Tonight's bedtime story is about Gerald Stano, a serial killer with an attitude.
Born in Daytona Beach in 1951, Gerald tallied a body count of 41 as a result of his deep resentment towards a world of "bitches." A former short order cook, this misogynist killer truly enjoyed the act of killing. He did it with glee and impunity. His decade-long crime spree began in 1969 and spanned across three states -- Florida, New Jersey and Pennsylvania. His victims of choice were generally prostitutes, runaways and hitchhiking teen agers.
Unlike most other serial killers, he never raped his victims -- instead he submitted them to slow, painful deaths. As one of the investigating officers pointed out, "He thinks about three things: stereo systems, cars, and killing women." Stano was arrested 1978 and charged with the December, 1973, murder of Cathy Lee Scharf, a 17-year-old hitchhiker from Port Orange, Florida.

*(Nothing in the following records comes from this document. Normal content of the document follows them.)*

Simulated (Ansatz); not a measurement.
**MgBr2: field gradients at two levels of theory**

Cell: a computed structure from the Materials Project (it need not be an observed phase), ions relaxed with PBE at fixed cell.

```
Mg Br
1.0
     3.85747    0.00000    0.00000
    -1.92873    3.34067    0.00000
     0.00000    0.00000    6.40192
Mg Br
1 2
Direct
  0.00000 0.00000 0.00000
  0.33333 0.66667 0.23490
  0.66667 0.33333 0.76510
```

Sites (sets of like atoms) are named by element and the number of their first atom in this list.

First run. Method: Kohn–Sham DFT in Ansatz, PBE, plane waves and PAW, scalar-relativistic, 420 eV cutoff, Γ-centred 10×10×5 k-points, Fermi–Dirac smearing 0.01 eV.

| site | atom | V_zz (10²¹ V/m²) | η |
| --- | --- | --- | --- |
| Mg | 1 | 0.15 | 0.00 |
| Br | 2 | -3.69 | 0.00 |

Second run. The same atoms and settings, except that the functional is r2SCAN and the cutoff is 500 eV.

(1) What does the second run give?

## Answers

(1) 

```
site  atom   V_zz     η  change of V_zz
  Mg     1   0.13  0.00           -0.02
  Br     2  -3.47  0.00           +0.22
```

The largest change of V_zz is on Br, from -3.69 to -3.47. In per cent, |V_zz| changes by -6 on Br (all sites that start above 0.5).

Stano confessed picking up the teen ager while she was hitchhiking on U.S. 1 in Port Orange and choking her repeatedly over several hours. After finally killing the girl, he dumped her body in a drainage ditch, cleaned up and went roller skating. Hunters found her decomposed body at the Merritt Island National Wildlife Refuge near Titusville on January 19, 1974.
In 1983 Stano was convicted and sentenced to Old Sparky, Florida's temperamental, three-legged electric chair. He also was condemned for the murders of Susan Bickrest, 24, and Cathy Muldoon, 23, in Volusia County. He got life sentences for six other slayings. After 25 years of appeals, Gerald was executed at 7:00 AM, March 23, 1998. For his last meal, Stano ordered a Delmonico steak, baked potato with sour cream and bacon bits, some French bread with butter and a tossed salad topped with blue cheese dressing. He finished the meal with half gallon of mint chocolate chip ice cream and two liters of Dr. Pepper.
Stano was the first death row inmate to die in Florida's 75-year-old, oak chair since the March 25, 1997 flaming execution of Pedro Medina. After a foot-long flame leaped from the head of Medina -- the second malfunction by the chair within seven years -- State authorities imposed a one-year moratorium on electrocutions. Investigators eventually determined the malfunction was caused by the executioners' failure to properly apply electrically conducting sponges in the chair's headpiece. With a heavily backed-up execution schedule and coming elections, the state's Senate voted unanimously to reinstate electrocution and scheduled four within an eight-day period.
The first on the block was Stano. The unrepentant killer made no final statement and stared straight ahead as he was strapped in. Following his death -- which, unlike in previous executions, no smoke or flames came shooting out of his head -- his attorneys distributed a written statement in which he thanked his friends and supporters: "Know that I love you all and cherish your love. Thanks for staying with me when people ridiculed you... I am innocent."
Sweet dreams, and may you forever remain Crazy 4 Crazies.